In today's fast-moving enterprise landscape, making supply chain management more efficient should be a top priority. As the pace of business increases, challenges that once seemed far off on the horizon soon arrive at a company's doorstep. Poor links on the supply chain are magnified as they drag down a company's efforts to be productive. And if a business's enterprise communication system still seems like a game of "can you hear me now?," it's clear that there is still a lot of work that needs to be done.
Efficiency is rapidly becoming an all-encompassing initiative. It's no longer enough to have most supply chain members up to speed. The total ecosystem will only perform as well as its weakest link. Improving speed without sacrificing quality requires a multi-faceted approach. Communications, infrastructure, ordering processes, transactions and personnel management at a granular level will all contribute to the rising and falling of the entire enterprise structure's fortunes.

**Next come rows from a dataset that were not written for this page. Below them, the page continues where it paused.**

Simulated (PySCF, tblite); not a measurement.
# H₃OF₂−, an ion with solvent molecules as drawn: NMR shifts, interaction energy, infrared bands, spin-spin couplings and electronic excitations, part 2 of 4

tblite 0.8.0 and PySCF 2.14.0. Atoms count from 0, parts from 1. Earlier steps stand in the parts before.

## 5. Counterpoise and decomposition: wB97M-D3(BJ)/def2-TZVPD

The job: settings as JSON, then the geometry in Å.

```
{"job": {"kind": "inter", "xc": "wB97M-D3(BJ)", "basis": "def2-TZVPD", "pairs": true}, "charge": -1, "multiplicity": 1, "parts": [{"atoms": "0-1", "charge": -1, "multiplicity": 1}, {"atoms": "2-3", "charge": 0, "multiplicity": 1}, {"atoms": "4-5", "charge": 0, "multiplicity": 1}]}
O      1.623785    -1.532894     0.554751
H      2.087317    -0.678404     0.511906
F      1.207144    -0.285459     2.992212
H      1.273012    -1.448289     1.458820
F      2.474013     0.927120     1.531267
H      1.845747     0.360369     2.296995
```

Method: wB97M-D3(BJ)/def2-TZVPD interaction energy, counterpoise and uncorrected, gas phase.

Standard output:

As supply chains become more digital, this means that many supply chain management technologies and systems will have more overlap. This can mean heightened complexity, which requires more intricate, intense management strategies. On the other hand, this natural convergence offers businesses a way to streamline their operations, making them more dynamic and economical.
Let's take a look at some strategies to improve supply chain management.
1. Enter the cloud: A sweeping technological transformation may be in store for companies that choose to adopt the cloud for some of their business-critical supply chain needs. The disruptive technology has received accolades for the potential benefits it offers operations oversight, information storage and managed file transfers. In the cloud, applications and data are stored on physical or virtual servers, often managed by an IT services provider for optimal security. This simplifies access and sharing techniques, which can greatly increase productivity.
Forbes contributor Louis Columbus observed that, deployed intelligently, the cloud can help supply chains achieve their upside potential. However, not all applications are fit for the cloud. Enterprises should weigh the cloud's capacity to simplify a system's effect on the network versus the sensitivity of data sharing. Sales and operations planning, transport management systems and store shelf optimization are three cloud-friendly supply chain applications. Many suppliers and customers can benefit from access to this information, while they are not critical privacy risks.
2. Unify communications platforms: Many companies operate with less-than-efficient supply chains, simply because they haven't updated communications practices or upgraded to new technologies. The slow vestiges of paper-based communications are still apparent in communications approaches that run primarily through email, with faxes, phones and messaging tools also included to some extent. Waiting for email confirmations and printed orders from a supplier can slow a company's progress. On the other hand, mixing mobile messaging, email, landline phones and other forms of communication increases the risk that the message will be garbled or information integrity may be compromised.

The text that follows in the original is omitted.